Nothing worth doing is ever easy. That may be a cliché, but it is so very true. Becoming a Performance-Based Contracting™ company is NOT an easy thing to do. If it was, everyone would be doing it, right? And yet there are many HVAC contractors who have successfully implemented the performance concepts into their business cultures, their service mindset, and the work they provide customers.

During the 2018 National Comfort Institute (NCI) Summit in Austin, TX, we gathered together a panel of six of these contractors to share their struggles with implementing performance into their companies and how they overcame them. Facilitated by NCI CEO and Chairman Dominick Guarino, panelists interacted with the attendee audience to create a dynamic program of sharing on not only how to overcome the hurdles to implementing performance, but their success stories as well.

The panelists included the following Performance-Based contractors:

  • Jim Ball, Ball Heating & Air, Biloxi, MS
  • Tom Johnson, TM Johnson Bros, Cambridge MN
  • Nancy McKeraghan, Canco Climatecare, New Market, ON
  • Jose Montes, Kennihan Plumbing, Heating & AC, Valencia PA
  • Kevin Walsh, Schaafsma Heating and Cooling, Grand Rapids, MI
  • Paul Wieboldt, Tradewinds, AP, Waco, TX.

The comments and discussion have been divided into eight sections (not necessarily in the order they were delivered) to organize this in a more useful way for our readers. The sections are as follows:

  1. Getting Started in Performance
  2. Moving Forward
  3. Processes
  4. Technology Concerns
  5. Training
  6. Recruitment
  7. Keeping Score
  8. Promotion and Marketing.

So, without further ado, here is the discussion on how these contractors overcame hurdles and achieved success in implementing Performance-Based Contracting™ into their companies.

Getting Started in Performance

It is always difficult to get started. The high-performance path is a big one and sometimes the hardest part is taking that first, little step to get started.

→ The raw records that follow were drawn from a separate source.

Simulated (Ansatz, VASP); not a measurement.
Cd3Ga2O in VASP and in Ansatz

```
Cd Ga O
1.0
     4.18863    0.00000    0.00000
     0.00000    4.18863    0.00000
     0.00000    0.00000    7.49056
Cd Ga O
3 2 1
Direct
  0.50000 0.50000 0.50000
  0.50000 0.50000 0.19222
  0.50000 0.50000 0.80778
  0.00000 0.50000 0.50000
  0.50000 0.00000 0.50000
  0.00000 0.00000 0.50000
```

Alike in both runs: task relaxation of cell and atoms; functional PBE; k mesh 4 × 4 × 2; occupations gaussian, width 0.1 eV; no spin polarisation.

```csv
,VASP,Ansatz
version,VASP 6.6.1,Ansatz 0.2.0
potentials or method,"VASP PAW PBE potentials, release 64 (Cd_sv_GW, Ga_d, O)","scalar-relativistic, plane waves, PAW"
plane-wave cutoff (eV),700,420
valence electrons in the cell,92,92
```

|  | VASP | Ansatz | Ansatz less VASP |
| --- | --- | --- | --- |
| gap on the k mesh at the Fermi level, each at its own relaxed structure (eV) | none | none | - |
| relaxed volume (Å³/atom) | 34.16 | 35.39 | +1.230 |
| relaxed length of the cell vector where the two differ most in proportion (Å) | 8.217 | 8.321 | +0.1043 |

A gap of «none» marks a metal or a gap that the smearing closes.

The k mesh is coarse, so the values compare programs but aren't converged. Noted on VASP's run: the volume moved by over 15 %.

Q: Jonathan Esquivel from Austin Star Services, Austin, TX asks, “I am a first-generation owner/operator struggling with doing everything to keep my company running. I want to start implementing performance, but just don’t have the time. How can I get people who can help me move into that next step of running a business – working on it, not actually in it.”

A: Jim Ball: Even though I am the second generation doesn’t mean I wasn’t around to see the struggles the first generation went through.

My dad started the business in 1964 and I was born in 1969. During the 1970s Dad was on the phone every night when he got home from work. He’d be on that phone all night long talking to builders, trying to collect money, and more.

Finally, in the 1980s, we realized that new construction wasn’t going to cut it for us. He made a decision and committed fully to going into the
residential replacement and service business at a time when we were almost out of money and out of business.

You have to make your mind up and do everything you can to remain committed to the result you want. Not only about what markets you serve, but how you serve them. It won’t be easy.
We have the opportunity to change people’s lives every day. It’s a privilege that’s been bestowed upon us and we often take it for granted. Not only in terms of customers but also with regard to those who work with us.

It’s our job to help move those people forward. Let them see what our goals are. To do this requires effective communication of those goals every day.

Mike Greany, All Pro Plumbing, Heating, Air, & Electrical, Ontario, CA: I gree with what Jim says.

I started my business by myself as an owner/operator and its only technician. I ran it successfully for 10 years.

Part of that was because I belonged to associations with similar business interests and that had people there to help me. At the end of the day, I sold that business for a profit and took a bigger path with the company I work for today.

In my opinion, the best thing you can do is join an association like THIS association. NCI members have already faced the struggles you’re facing. You can call anyone in this group for advice and help.